You leave the office and fall into the your usual behavior of eating the wrong foods and not exercising, in addition to missing the next two appointments. When you do go back to the physician’s office, your “test” numbers have not improved and in fact have gotten worse.
You made little or no effort to comply with the physician’s instructions and, in effect, have jeopardized your health. There has been no “value-added” improvement. Whose fault is this? Should the physician lose his or her job?
In many schools across the country, the fault would rest with the teacher. If students and parents do not follow through on assignments, deadlines, attendance, or commitment, it becomes the teacher’s fault. Students and parents are off the hook. It’s as if students and parents have no responsibility for educational outcomes.
At a time when we all want high-quality education, politicians and bureaucrats are chasing simplistic and untested answers to improve teaching and learning. States “are racing ahead based on promises made to Washington or local political imperatives that prioritize an unwavering commitment to unproven approaches,” said Grover J. Whitehurst, a senior fellow at the Brookings Institution.
On the surface, it seems simple. Test children to see if teachers were effective. But, there are questions you have to ask about this initiative.
- Are the tests valid and reliable measures of student achievement?
- In analyzing the scores, who is included? Are students who were not in the class for the entire process included in the data? What about special education students?
- Are the achievement comparisons made by a cohort analysis of students who participated in the entire program?
- What about transients? Some teachers face a continually changing student class load. Are teachers responsible for the achievement level of students who did not participate in the entire process?
- What about teachers whose areas are not specifically tested — fine arts, physical education, foreign language, or social studies? How will they be assessed?
- Does the culture and climate of the entire school affect the classroom, instruction, and achievement?
- What about the research on “value-added” assessments? Are these instruments reliable, producing consistent results over time?
- What about the role of principals and superintendents? Are they culpable for the lack of student achievement based on test metrics?
Teaching is not simply implementing a recipe. It is not just “doing” and implementing. Teaching is more than that. It has to do with teachers and students “being” together in a creative and stimulating process.

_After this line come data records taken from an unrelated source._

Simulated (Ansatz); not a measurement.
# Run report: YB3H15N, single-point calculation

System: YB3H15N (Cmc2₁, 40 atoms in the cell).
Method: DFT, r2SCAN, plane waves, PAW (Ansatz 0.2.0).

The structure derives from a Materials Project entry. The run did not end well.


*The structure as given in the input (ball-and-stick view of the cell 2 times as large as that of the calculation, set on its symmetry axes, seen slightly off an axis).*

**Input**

Simplistic reliance on tests coupled with complicated rubrics can have devastating impacts. Who would want to work in a profession where you are held accountable for factors out of your control? Are creative and innovative people going to enter a profession that is perceived to be a technocratic activity, rather than a professional obligation?
Yet, we want smart, creative, and engaging teachers, as long as they paint by the numbers. Make sense to you? Is there another way?